Need E2E ONNX op tests in CI
Problem: We don't test onnx ops in our CI
- sometimes bad onnx lowering slip past code review
- SHARK-TestSuite catches some of them, but it's easy to improperly write test cases that don't actually run
- onnx lowerings regress and get missed because SHARK-TestSuite isn't run as a part of the CI
- While IREE, a downstream project, does test for onnx nodes numerically, sometimes it's hard to tell whether an onnx failure is caused by something in IREE or torch-mlir
For example, we have these Onnx Ops that have made their way into torch-mlir but ultimately don't run in IREE's test suites:
- LSTM (i wrote this and thought this worked based on SHARK-TestSuite!)
- STFT
- HardMax (and many, many more!)
If we have some onnx node tests in torch-mlir CI:
- if an op works, we know that it's a downstream problem with IREE
- if an op doesn't work, we know exactly why because the error messages and the failures will be right there inside the CI
- if an op regresses, we know exactly who & what is responsibl
Problems with existing solutions
our existing test-suite
We have an existing test-suite in projects/pt1 that imports a lot of pytorch ops, and performs numerical comparison with native pytorch via a variety of paths, including ONNX.
There are two main problems with these:
- some Onnx ops don't have pytorch analogues and cannot be tested here
- with ops that represent layers & carry weights, the existing testing infrastructure generates weights separately between pytorch and torch-mlir, causing the test cases to always fail numerically.
testing downstream in IREE
Our downstream project IREE does run good torch node tests, but reports many of the onnx ops that we've lowered as failing. I haven't found a way to view the error messages, and it's also hard to tell whether these failures are due to IREE or torch-mlir.
Proposed solution:
We should add a CI script and some testing scripts to torch-mlir that:
- downloads models and test inputs and reference outputs from the official ONNX op test-suite.

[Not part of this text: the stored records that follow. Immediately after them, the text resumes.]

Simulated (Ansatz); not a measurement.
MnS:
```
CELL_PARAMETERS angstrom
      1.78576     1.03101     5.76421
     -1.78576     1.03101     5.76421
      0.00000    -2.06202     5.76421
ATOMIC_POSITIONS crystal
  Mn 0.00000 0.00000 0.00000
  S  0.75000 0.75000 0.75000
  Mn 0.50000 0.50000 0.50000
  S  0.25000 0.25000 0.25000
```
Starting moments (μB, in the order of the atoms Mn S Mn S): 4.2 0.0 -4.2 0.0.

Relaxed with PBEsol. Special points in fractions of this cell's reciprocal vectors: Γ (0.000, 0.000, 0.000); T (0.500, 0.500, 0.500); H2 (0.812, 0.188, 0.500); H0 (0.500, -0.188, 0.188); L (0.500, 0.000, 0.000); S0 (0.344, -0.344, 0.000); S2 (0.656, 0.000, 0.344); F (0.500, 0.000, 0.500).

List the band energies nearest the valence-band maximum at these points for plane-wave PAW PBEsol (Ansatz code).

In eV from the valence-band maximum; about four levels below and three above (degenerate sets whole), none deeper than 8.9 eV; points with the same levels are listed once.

- @scotttodd has it converted to mlir and stored in SHARK-TestSuite here
- run these test cases
- report on CI
https://github.com/nod-ai/onnxruntime/tree/iree_ep/onnxruntime/core/providers/iree
Maybe we can use onnxruntime to directly plug into onnx's tests and not have to write additional data / model preprocessing scripts.
Our downstream project IREE does run good torch node tests, but reports many of the onnx ops that we've lowered as failing. I haven't found a way to view the error messages, and it's also hard to tell whether these failures are due to IREE or torch-mlir.
I archived some historical logs here:
- https://gist.github.com/ScottTodd/1a02531cc76a3b8566428207e39d1870
- https://gist.github.com/ScottTodd/ecc9c57c01bfc5e996a15cdd38df6a9c
At the time I decided that the full output would be too noisy to include on all CI runs. The list of failures may be small enough now to revise that decision. Generally, you can run pytest with -rA (https://docs.pytest.org/en/stable/how-to/output.html) to see output from XFAIL'd tests, or run with --ignore-xfails (see other custom flags in the conftest.py file).
@rsuderman got some references I could see on how to run torch-mlir and get numerical results w/o using IREE?
We had some good experience with the onnx.reference evaluator where onnxruntime would lack support for some ops or dtypes (e.g. bfloat16).
@renxida Hi! When you say that these ops fail, do you expect them to have linalg lowerings?
@vinayakdsci yup! I'm expecting them to work e2e.
In an ideal world, instead of pushing many ops through layer by layer, then coming back to try to push them through the next layer while trying to remember how our old implementations work, I'd like us to push each op through the whole way before moving on to the next thing.
@renxida I agree :) But I just wanted to point this out that many ops could be failing because of missing torch to linalg lowerings. And don't worry, I am sure we will be able to push them through!